Victoria Tauli-Corpuz in Geneva, Switzerland wants work stopped on the Dakota Access pipeline, calling it a threat to drinking water supplies and some of the sacred sites of the Standing rock Sioux Tribe.

“The tribe was denied access to information and excluded from consultations at the planning stage of the project and environmental assessments failed to disclose the presence and proximity of the Standing Rock Sioux reservation,” said the envoy in a statement.

But one North Dakota federal doesn’t think all of the Indian protesters are as pure of heart as they claim to be, saying “the mindless and senseless criminal activity of the hooligans that chose to accompany the protest movement” acted out by a small and fractious percentage of the entourage at the Lake Oahe site along the pipeline.

Judge Daniel Lee Hovland said some of the protesters engaged “in mindless and senseless criminal mayhem,” including vandalizing and defacing construction equipment, trespassing, obstruction work on the pipeline and verbal taunting, harassing and showing disrespect to members of the law enforcement community.”
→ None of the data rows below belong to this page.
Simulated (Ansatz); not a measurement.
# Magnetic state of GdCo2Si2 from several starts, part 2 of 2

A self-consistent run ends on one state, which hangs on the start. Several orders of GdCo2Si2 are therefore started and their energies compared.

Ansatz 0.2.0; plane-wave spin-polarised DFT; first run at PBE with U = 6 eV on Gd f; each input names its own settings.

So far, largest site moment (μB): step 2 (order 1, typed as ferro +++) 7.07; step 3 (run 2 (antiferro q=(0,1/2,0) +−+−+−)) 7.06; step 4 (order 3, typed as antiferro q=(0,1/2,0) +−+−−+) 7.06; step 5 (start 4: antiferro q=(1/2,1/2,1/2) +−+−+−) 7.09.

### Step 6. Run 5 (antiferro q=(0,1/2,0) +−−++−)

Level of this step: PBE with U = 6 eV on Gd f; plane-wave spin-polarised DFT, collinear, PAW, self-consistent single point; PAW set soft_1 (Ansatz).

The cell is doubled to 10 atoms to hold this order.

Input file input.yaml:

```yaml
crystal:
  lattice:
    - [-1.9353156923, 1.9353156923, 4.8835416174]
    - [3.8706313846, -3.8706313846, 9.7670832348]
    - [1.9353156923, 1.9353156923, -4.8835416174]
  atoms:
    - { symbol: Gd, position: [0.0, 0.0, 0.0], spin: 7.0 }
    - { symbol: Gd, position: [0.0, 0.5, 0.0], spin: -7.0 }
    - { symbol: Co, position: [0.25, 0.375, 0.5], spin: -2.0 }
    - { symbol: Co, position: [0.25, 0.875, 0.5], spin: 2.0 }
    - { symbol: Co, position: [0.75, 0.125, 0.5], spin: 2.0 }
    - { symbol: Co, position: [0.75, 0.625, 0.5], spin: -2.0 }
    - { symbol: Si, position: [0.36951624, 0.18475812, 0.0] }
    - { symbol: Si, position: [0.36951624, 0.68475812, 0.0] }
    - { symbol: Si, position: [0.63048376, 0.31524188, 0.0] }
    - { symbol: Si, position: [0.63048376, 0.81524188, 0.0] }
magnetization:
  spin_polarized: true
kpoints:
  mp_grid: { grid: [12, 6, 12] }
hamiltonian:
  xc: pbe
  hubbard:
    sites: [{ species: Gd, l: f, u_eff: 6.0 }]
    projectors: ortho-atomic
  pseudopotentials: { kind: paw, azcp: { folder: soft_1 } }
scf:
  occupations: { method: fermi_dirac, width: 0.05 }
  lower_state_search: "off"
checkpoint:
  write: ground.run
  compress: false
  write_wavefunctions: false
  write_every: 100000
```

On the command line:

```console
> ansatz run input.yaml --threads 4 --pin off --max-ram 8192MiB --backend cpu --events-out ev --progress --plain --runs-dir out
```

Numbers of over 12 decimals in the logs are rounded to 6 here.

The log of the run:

The judge said it’s clear the protesters have already caused millions of dollars in damage and “to suggest that all of the protest activities to date have been “peaceful” and law-abiding defies common sense and reality.”

He said many of the instigators are from out-of-state and have political interests in the pipeline protest and hidden agendas vastly different and far removed from the legitimate interests of Native Americans of the Standing Rock Sioux Tribe.